Interpreting micro-trends in the fast-moving London property market is a notoriously inexact science, yet the latest LonRes sales figures for Belgravia and Knightsbridge are encouraging.
Almost all the key indicators are moving in the right direction.
The average achieved price July to September is up 0.6 per cent on a year ago – a modest rise, certainly, but in the wider context, a significant sign of returning confidence. Average flat prices in the area have risen by 4.5 per cent in the past five years, with buyers paying £97 more per square foot than they did in 2012.
Again, the rise is hardly spectacular, but it shows the increasing interest in the prime central London property market.
Perhaps the most striking statistic relates to the volume of transactions between July and September – up 37 per cent on the equivalent three-month period last year. This bears out what we have been experiencing first hand: that clients who were sitting on their hands at the time of the EU Referendum are now prepared to make their moves in the market, undaunted by uncertainties over Brexit.
Buyers have significantly more properties to choose from – the number of properties available in the area is up 3.7% on a year ago – which is another positive sign.
We take particular encouragement from the fact that, not for the first time, Belgravia and Knightsbridge are out-performing central London as a whole. 21.6%of properties in the area sold within three months during the third quarter of 2017, compared with 20.2% in the whole of central London.
As always, the better the area, the stronger and more reliable the demand. A Belgravia town house will never go out of fashion.
One of our mantras in the past two years has been that properties need to be priced realistically: if owners misread the market and overvalue their assets, they will be disappointed.
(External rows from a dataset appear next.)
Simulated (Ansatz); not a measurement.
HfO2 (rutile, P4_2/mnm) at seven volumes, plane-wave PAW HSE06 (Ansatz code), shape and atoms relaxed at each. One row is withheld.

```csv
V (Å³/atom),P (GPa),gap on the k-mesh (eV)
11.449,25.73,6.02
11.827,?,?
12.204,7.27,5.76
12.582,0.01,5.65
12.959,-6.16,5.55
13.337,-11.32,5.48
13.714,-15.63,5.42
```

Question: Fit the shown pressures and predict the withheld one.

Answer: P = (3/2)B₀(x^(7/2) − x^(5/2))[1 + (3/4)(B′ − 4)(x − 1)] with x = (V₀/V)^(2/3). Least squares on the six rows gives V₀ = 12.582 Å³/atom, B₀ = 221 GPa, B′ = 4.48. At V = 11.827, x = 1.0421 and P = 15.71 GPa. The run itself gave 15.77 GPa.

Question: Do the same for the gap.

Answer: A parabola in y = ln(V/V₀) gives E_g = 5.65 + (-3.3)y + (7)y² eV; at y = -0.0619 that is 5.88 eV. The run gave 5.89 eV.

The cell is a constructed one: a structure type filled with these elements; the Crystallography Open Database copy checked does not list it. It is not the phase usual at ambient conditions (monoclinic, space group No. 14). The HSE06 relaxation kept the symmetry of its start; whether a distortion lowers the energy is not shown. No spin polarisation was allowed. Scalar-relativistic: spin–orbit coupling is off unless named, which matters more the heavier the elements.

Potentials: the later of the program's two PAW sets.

This simple fact of economic life is highlighted by another stand-out statistic in the LonRes report: the fact that properties which sold between July and September achieved a sale price of, on average, 8.3% below the initial asking price.
Many homeowners have clearly got the message. Of the properties currently on the market, 43.4% have been reduced in price, yet, others prefer to wait for an upturn in the housing market.
The good news is that, after a period of uncertainty over the past twelve months, confidence is gradually rising as investors return to prime central London.